THE ARTICLE “Six Ways To Carry Gels On Long Runs” by NYC Running Mama for Women’s Running, re-posted on Competitor.com definitely falls into the running ‘MacGyver’ category. Those who take long runs of greater than 75-90 minutes in duration are familiar with various tactics to store and access nutrition and water during these runs. I find summer runs to be most problematic because there are less layers of clothes to wear, the construction of which tend to be less sturdy and lighter. Thus there are fewer available pockets of sufficient size to store small items like earphones, money, and ID, as well as a phone. This is especially difficult to deal with if having free hands is important to comfort and running ease.

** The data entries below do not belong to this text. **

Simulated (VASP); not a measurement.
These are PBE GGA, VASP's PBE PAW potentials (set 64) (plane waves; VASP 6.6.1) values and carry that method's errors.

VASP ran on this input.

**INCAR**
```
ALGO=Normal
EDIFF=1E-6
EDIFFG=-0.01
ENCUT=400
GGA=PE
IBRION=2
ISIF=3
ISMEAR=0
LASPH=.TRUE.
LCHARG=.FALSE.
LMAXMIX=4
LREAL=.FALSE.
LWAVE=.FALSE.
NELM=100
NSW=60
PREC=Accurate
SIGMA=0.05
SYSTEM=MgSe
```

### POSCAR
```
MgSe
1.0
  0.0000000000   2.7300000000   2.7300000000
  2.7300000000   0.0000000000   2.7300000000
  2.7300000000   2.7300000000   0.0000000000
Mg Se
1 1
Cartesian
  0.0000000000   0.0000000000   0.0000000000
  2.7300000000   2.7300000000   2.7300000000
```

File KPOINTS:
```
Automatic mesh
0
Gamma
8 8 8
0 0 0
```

So although there are 6 ways suggested by the article, only one (pinning to shorts) seems truly workable for comfort’s sake for many runners. The key to the remaining five suggestions being workable lies with the specific piece of ‘equipment’ utilized:
Pockets: An effort must be made in advance to search for, purchase, and trial apparel that have pockets. Of course this gear must, more importantly, accommodate the weather and be ‘breathable’ on bodies that quickly heat up with moderately intense physical activity. What works for one person may not for another, so like finding the ‘right’ shoe, finding pocketed clothes can be a challenge.
Bra: Remember this story initially appeared in a women’s running magazine. If you do wear a sports bra, it would seem that the best place to store gels/etc would NOT be next to the skin. There are brands with outside pockets in various locations advertised on the internet. As with other pocketed apparel, the primary purpose of the bra must serve the wearer well; that there’s also a pocket for storage would be a plus.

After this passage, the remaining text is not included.